After the judgment was typed, the Chief Justice signed the same, and the stenographer brought it to me for my signature. I took the judgement to the Chief Justice after the lunch interval and told him that the portion relating to the expunging of strictures against the State Housing Board officials did not need to be there, because we were allowing the Writ Appeal on a new point which was not raised before the single Judge. I further told the Chief Justice that perhaps, on the materials placed before him, the learned single Judge may have been justified in passing the strictures. I also told the Chief Justice that Justice Ismail, who had passed the strictures, already had a grievance about the Chief Justice, who had written in an earlier Writ Appeal (decided before I joined the First Bench) that “Writ jurisdiction should not be exercised in a hackneyed manner.” That observation was made regarding a case where a Writ Petition had been allowed by Justice Ismail but later dismissed by the First Bench in Writ Appeal. Justice Ismail had taken this remark to heart, and said in open court several times that he only knew how to exercise Writ jurisdiction in a hackneyed manner, and that if anyone felt aggrieved by his orders they may go in Writ Appeal to the First Bench and have justice done to him. I mentioned this fact to the Chief Justice, and suggested that the offending portion in the Writ Appeal judgement be deleted. Justice Veeraswamy looked at me for a minute or two and said, “Judge, you are right.” He then took his pen and struck off those two or three lines, and asked me whether I was satisfied with the correction in the judgement. I thanked him for the correction and signed it.

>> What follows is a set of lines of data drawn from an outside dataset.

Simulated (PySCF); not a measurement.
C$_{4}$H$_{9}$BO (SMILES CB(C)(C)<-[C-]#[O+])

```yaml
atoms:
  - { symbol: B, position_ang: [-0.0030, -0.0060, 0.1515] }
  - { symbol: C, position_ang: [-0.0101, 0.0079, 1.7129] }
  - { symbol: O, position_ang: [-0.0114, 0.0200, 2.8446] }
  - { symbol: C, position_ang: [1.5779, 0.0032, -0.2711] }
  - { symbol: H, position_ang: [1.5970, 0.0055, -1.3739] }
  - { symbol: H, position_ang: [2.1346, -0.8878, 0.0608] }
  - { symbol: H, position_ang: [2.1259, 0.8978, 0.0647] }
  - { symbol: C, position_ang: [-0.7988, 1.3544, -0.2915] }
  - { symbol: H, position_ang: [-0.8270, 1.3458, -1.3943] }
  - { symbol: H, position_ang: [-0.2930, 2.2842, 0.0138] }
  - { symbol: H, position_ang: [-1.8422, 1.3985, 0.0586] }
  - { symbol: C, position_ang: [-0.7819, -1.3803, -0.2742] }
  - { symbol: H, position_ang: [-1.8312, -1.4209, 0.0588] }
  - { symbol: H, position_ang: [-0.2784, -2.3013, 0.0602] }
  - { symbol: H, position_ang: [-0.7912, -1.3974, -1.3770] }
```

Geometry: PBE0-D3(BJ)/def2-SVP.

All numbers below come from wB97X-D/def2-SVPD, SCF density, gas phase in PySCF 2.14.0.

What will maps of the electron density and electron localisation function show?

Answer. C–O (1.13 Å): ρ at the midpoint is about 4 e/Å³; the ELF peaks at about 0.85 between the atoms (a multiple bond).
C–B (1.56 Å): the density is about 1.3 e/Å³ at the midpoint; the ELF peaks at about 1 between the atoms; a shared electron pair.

In the evening, while returning home, Justice Ismail asked me whether we, i.e. the First Bench, had sermonised in our judgement that his remarks against the State Housing Board officials were not justified and that harsh words break no bones. Obviously, some lawyers who were present in the First Court and had heard what the Chief Justice had dictated had carried tales to Justice Ismail during the lunch interval. I assured him that the First Bench had not made any such remarks, and that I would have the judgement sent to him for his perusal. The next morning, I called for the judgement and sent it to Justice Ismail. He was surprised to find that the offending two or three lines had been scored off and initialled by the Chief Justice. Justice Ismail then told me that he could hardly believe his eyes, because he was of opinion that the Chief Justice was so arrogant and self-opinionated that he would not change any portion of his judgement for the sake of anyone. Thereafter, Justice Ismail also began to tell other Judges that I was perhaps the only junior Judge in the High Court who could make Justice Veeraswamy change his opinion or make changes in his judgements.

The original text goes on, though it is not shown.